Wednesday, June 10, 2009

Evil over Good

1066: The Year of the Conquest, David Howarth, Penguin books, London, 1977.

I have read the above book several times and although it is not a scholarly book it is a enjoyable read. When it first came out some reviewers got rather upset over the books treatment of William. It is amazing to me that the story of Edward's alleged offering of the throne to William is taken seriously. It is plain nonsense. To review the facts.

1, Edward had neither the right nor the power to dispose of the English throne in this fashion without the express consent of the Witan, (a type of Parliament).

2, A few years after he allegedly made this offer he invited back to England a Son of Edmund "Ironside" named Edward with the apparent intention of making him his heir. This Edward died shortly after arriving in England in 1057 C.E., and it appears that his son Edgar was being groomed for the crown and would probably have succeeded Edward the Confessor if he had been of age. As it is Edgar was acclaimed as King after Harold's death at Hastings.
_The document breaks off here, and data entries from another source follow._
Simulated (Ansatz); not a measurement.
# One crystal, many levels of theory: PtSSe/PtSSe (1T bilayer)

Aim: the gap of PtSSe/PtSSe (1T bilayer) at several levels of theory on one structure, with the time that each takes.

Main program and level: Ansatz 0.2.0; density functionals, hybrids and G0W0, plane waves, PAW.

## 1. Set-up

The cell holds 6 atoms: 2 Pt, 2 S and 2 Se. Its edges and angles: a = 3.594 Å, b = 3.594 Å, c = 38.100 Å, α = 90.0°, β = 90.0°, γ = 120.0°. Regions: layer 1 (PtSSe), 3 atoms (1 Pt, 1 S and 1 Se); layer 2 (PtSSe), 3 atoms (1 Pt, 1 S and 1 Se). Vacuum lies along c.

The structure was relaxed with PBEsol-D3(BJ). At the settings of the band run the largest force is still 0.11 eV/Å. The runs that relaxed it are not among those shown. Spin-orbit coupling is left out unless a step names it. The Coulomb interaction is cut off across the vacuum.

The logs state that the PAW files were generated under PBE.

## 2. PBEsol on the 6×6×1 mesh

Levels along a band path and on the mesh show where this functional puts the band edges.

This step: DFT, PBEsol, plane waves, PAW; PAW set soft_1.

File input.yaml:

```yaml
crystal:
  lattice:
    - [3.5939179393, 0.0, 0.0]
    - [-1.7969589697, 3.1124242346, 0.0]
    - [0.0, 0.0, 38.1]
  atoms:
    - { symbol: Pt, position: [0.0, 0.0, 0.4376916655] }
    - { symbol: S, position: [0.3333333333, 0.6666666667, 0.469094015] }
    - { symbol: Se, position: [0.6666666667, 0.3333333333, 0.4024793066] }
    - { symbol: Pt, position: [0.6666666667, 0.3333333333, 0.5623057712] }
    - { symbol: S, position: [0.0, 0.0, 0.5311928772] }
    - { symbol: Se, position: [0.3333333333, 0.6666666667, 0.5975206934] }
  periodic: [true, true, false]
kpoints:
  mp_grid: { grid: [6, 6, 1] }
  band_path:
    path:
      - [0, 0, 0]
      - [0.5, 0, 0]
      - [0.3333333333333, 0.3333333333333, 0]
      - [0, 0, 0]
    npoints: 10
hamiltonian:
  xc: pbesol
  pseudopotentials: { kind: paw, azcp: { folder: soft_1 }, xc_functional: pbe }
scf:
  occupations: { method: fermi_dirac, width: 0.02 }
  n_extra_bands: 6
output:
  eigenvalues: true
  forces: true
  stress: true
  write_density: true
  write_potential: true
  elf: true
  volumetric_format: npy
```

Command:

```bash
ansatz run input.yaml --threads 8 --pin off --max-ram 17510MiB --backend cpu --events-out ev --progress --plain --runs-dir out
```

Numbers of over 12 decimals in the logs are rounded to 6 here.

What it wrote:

The whole story of Harold's "Oath" is also a lot of bull. Even if it is true, given the circumstances it was not binding and in fact being clearly coerced worthless in any sense. William was a winner and as such historians have spent centuries praising him while ignoring the disastrous effects of the conquest on the English people for the generation unfortunate enough to be conquered. There seems little doubt that the conquest both devastated England, diminished and impoverished the population. To say nothing of cultural damage. But then we know that the Conquest was a good thing because of long term benefits. So I guess it is alright to sacrifice past generations for our benefit?

This book is a reminder that the fact something happened doesn't mean that it was right or good. It is a pity that historians frequently forget that.

See also:

The Anglo-Saxon, Chronicle, Editor, Swanton, Michael, Phoenix Press, London, 1996.

Wood, Michael, In Search of England, University of California Press, Berkeley, 1999.